K-Chuck Radio: I’ve heard that Space Age Pop song before …

Space Age Pop is an eclectic subgenre of early to mid 1960’s pop music.  It experimented with stereo separations, it created a more percussive instrumental format, and invariably it was used as background music or instrumental filler for everything from commercials to short films.

I’ve got a few examples of this cool Space Age Pop today on K-Chuck Radio, so let’s take a listen, shall we?

Georgia Camp Meeting

The Swe-Danes were a trio of vocalese experts, and they turned their voices into equivalent musical instruments.  The group had some popularity throughout Europe, and some of their songs were used as background music for various movie soundtracks.

Mah Nà Mah Nà

This was originally recorded as the soundtrack for a Scandinavian softcore film, which was released in America as “Sweden – Heaven and Hell.”  But most people know it today as one of the original early sketches from the Muppets.

Solfeggio (Song of the Nairobi Trio)

This little piece of pop became the soundtrack for a funny Ernie Kovacs sketch in which the Nairobi Trio, three actors in monkey masks, try to perform the song – and invariably mess it up, to hilarious consequences.  I can still see the one monkey-man using mallets to drum on the second monkey-man’s head, while a third monkey-man uses a conductor’s baton as a simian metronome.  Ha.

No Matter What Shape (Your Stomach Is In)

If I told you that this funky, 1960’s-era piece of garage rock was actually the soundtrack for an antacid commercial, would you believe me?  Well, it was.  “The T-Bones” were another name for the legendary Wrecking Crew, the first-call studio musicians of Los Angeles whose instruments are the backbone of three out of every four 1960’s-era hits.

Left Bank Two

If you were a fan of the children’s TV show Vision On (which I was), this was one of the soundtrack songs that was used in one of the show’s weekly sketches.  Interestingly, Vision On focused their energy on the show being designed for the hearing and non-hearing audience, so a song like this – with no words – worked well for those who could watch AND hear the show.

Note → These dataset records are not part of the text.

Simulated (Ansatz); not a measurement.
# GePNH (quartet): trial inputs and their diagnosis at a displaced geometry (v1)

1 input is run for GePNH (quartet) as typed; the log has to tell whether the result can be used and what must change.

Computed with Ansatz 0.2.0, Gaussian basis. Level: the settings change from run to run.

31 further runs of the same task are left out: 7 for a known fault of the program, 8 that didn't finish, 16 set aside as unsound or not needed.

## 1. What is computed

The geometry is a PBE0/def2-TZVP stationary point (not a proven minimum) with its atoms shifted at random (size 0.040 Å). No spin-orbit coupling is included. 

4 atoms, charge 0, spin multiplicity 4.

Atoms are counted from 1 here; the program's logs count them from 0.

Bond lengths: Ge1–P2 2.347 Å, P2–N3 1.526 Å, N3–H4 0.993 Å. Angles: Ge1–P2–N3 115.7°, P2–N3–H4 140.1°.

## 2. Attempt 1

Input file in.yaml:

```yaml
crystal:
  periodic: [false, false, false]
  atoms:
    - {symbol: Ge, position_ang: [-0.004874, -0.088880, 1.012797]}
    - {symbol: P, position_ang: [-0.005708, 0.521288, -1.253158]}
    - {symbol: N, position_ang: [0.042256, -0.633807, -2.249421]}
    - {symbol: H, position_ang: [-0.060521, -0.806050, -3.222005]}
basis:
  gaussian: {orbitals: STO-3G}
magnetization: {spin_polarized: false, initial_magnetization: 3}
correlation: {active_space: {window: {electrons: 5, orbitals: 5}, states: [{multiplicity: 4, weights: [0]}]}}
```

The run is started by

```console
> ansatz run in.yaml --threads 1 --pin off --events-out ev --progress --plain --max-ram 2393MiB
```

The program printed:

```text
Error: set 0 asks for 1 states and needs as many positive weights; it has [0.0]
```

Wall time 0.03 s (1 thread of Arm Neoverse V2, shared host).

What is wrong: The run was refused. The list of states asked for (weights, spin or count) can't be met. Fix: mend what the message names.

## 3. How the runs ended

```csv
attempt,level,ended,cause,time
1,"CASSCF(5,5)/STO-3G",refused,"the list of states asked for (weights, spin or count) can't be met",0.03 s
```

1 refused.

Nothing like taking Beethoven’s “Ode to Joy” and turning it into an early dance hit.  It’s kind of hard to shoehorn this track into a dance beat, but Apollo 100 frontman Tom Parker does his best.  Turns it into a 6/8 measure, and then adds a 4/4 hard rock guitar bridge.   This MAY have been influenced by a similar version of “Ode to Joy” that appeared on the soundtrack to the film Deep Throat.  No, I’m not linking to that one in this blog post, you freaks.


This was one of the first synthesizer-generated singles to ever break through to the mainstream.  A few years later, a remake of this, by the studio group Hot Butter, actually cracked the Top 10.  I actually remember this track being used by Boston television station WKBG (56) as part of their commercial bumpers.  But then again, I also remember their big TV host was Boston radio personality Dale Dorman, so there’s that.

All of Me

One final track, and this may require you to put on your headphones.  Juan Garcia Esquivel used the power of early stereo recordings to have his sounds bounce from one eardrum to the next.  The Esquivel recordings were space age pop at their best.  That, and the ethereal chorus on every track …

So there you go … you’ve heard them before, and now you can hear them again, on K-Chuck Radio!